May 9th, 2006 at 8:10 am
You are correct that the gift limit is now $11k. But the cutoff for the IRS ignoring a loan is still $10k. If it goes over $10k, then it is potentially subject to the imputed interest rules.
October 16th, 2007 at 1:20 pm
what does it mean “And for loans of up to $100,000 the IRS will not get involved as long as the borrower’s investment earnings don’t exceed $1,000 per year.” as stated in your article. Also, is there a “button” to forward your articles via e-mail to a friend? (Did I miss it?) Thanks!

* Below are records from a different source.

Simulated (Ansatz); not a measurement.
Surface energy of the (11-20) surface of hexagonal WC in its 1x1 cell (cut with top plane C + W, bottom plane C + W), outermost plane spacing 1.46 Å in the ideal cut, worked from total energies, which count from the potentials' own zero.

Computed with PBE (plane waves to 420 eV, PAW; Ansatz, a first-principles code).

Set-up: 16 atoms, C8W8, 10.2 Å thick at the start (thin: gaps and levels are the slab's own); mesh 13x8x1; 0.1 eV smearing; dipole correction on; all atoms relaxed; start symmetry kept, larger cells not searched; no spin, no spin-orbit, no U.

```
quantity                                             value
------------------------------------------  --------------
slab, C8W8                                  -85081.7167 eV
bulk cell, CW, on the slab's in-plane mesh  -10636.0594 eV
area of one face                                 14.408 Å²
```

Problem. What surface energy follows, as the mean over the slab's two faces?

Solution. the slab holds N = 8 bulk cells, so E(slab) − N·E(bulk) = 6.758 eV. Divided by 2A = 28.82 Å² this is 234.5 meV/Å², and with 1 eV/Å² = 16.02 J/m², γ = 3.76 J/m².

September 10th, 2008 at 10:57 am
My daughter just finished graduate school and has borrowed over $125,000 over the past 2 years. She tried to consolidate her loans but was told by several companies that she owed too much money. She has come to me and her mother for help. We have the money to help her but I told her about the $100,000 limitation and I didn’t want to have trouble with the IRS. She was in an intership program last year and didn’t earn much. The school district would not pay her while she was in the program. She had a part time job at a coffeee bar but was injured away from work and could not work. She owns her own condo and has moved a roommate in to help with her expenses. She started back to teaching this September and with her master degree her gross salary will be $60,000 per year. The school distict pays her salary on a 12 month basis. She gets her first pay check at the end of September but we don’t know how much it will be. Can you help me or comment on the situation as I would like to give her the $125,000 but I will need the interest for the money we are lending and losing that intertest on the Money Market certificate that I will taking the money from. I will loan her the money in mid October at the expiration of the Money Market certificate so I will not be penalized for cashing it in. I have come up with an interest rate of .800% per annual. I figured her payment to me based on 119 months wouldbe about $1.084.75/month. Her mother told me last night that is too much that we should keep it under $1,000 or she wouldn’t have any money to live on. Her condo payment will be about $1,200 per month plus condo fees etc all of this would amount to about $!,500.00 per month (including her mortgage payment).
January 4th, 2009 at 2:29 pm
I wish to loan my son $50K at 5% simple annual interest toward purchase of a new home with payment due upon sale of previous home and “forgive” the interest payments as a gift under the $11K rule. Is there special contract wording I should follow?
March 9th, 2009 at 2:01 pm
My mother will lend me money (>10k, <100k) to pay off my credit card balances, rather than using outside debt consolidation, etc. It is not to purchase a house or invest. What is the required interest rate, to make things less complicated with the IRS? What sort of document is required?
June 16th, 2009 at 6:52 pm
I will loan my son 205K to buy a house for his primary residence. He is single and is making about 50K a year with around $800 in investment income. He is legally liable for this debt. What interest rate am I allow to charge him and what portion of the interest is taxable to me and tax deductible for him?
January 3rd, 2010 at 9:15 pm
what is the definition of “investment earnings”? Is it only referring to the stock, mutual funds? If I have rental income, does it count as investment income?
July 6th, 2011 at 12:58 pm
Is there a difference if the gift is from a US person in the US to foreign person in a foreign country?